With news reports indicating President Trump will cut funding for the National Endowment for the Arts and National Endowment for the Humanities as a gesture of supposed fiscal responsibility, it’s depressing for many of us working and teaching in these fields.
That these agencies are run on extremely small portions of the national budget underlines the extent to which all this is for show . Except, of course, it will have an effect. Apart from pandering to those suspicious of the value and political inclinations of artists and scholars, and demoralizing those who place great value in the importance of the humanities and culture, the dismantling of these federal programs would bring to an abrupt end the extraordinarily important work they perform in advancing research, scholarship and culture.

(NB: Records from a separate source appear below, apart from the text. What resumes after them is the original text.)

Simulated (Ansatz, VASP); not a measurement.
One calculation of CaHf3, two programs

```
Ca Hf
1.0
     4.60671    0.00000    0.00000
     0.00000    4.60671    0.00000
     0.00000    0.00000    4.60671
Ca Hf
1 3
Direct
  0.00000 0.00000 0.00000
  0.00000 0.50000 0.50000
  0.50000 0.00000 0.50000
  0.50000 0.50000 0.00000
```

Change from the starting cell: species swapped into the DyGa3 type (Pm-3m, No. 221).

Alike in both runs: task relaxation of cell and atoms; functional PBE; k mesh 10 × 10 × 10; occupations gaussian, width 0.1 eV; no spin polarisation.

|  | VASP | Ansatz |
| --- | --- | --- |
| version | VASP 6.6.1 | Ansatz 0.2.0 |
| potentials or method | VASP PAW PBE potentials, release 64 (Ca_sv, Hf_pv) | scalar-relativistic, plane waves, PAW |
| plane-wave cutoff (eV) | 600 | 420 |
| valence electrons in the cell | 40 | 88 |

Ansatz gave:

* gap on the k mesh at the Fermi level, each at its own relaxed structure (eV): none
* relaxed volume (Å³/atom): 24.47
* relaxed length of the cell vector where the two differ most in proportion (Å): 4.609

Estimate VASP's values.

Such prejudiced thinking is at odds with valuing and appreciating the extraordinarily broad range of projects supported by NEA/NEH. Federally supported initiatives such as these are not in existence to support or challenge the political leanings or biases of the presidency, Congress, Senate, Supreme Court or whatever. Instead, these grant-awarding bodies exist to provide much-needed and much-appreciated funds for academic research and cultural provision. Simply put, much of this activity and provision would not otherwise exist were it not for the fundamentally important bodies of the NEH/NEA. It’s a scandal that for the vital work they do, they are allocated budgets noticeably frugal and completely inadequate.
Given that cutting the NEH/NEA will do nothing to positively impact the nation’s deficit, this planned axing represents a serious diminishment in the cultural and educational life and health of the nation. Doubtless we would all agree that the nation continues to grapple with monumental problems on a great many fronts, but the continued operating of these agencies are most assuredly not among these problems. Quite the reverse.
It might perhaps be more fruitful to assert or remind ourselves that the varied projects funded by NEH/NEA are vital to the cultural and educational health of the nation. Educated children, and educated adults, are all better equipped to live more fulfilled lives. Access to cultural institutions such as museums and galleries is a right Americans should safeguard and defend. Learning and the offerings of higher education are vital routes to betterment for countless Americans. It would be self-defeating if important sources of funding for cash-strapped teachers and workers in the cultural sector were summarily and punitively withdrawn. Perhaps unbeknownst to some politicians, the most active faculty of our universities encourage, among one another and the students in their classes and seminars, reasoned arguments, critical thinking and enquiring research — vital to the intellectual and cultural health of our nation.
From award-winning documentaries viewed by tens of millions of Americans to numerous Pulitzer Prize-winning books and music, the work of the NEH/NEA is unquestionably vital to the literary and cultural state of the nation. And though vindictive politicians have long been skeptical of the existence of the NEA in the face of prejudice that panders to base ignorance, the organization has continued to work to support creativity across a wide range of communities. It does so not only by providing material assistance to artists but, equally as important, supporting opportunities for arts participation by diverse groups. Let’s hope wiser heads prevail and the NEH/NEA will not be used as whipping boys — punitively blamed or punished for the faults, incompetence or inadequacies of others.
Moving forward, those of us committed to the existence of independent, federally funded agencies that support research in the humanities and funding for the arts must join together with the millions of Americans who realize the importance of the arts in their lives and the lives of their children. We must do what we can to defend the existence of the NEH/NEA and, indeed, support increases in their budgets. Now, as much as at any time, the arts and humanities are essential. The folly of axing funding for the NEH/NEA would leave our nation significantly diminished.
Eddie Chambers is a professor of art and art history at The University of Texas at Austin.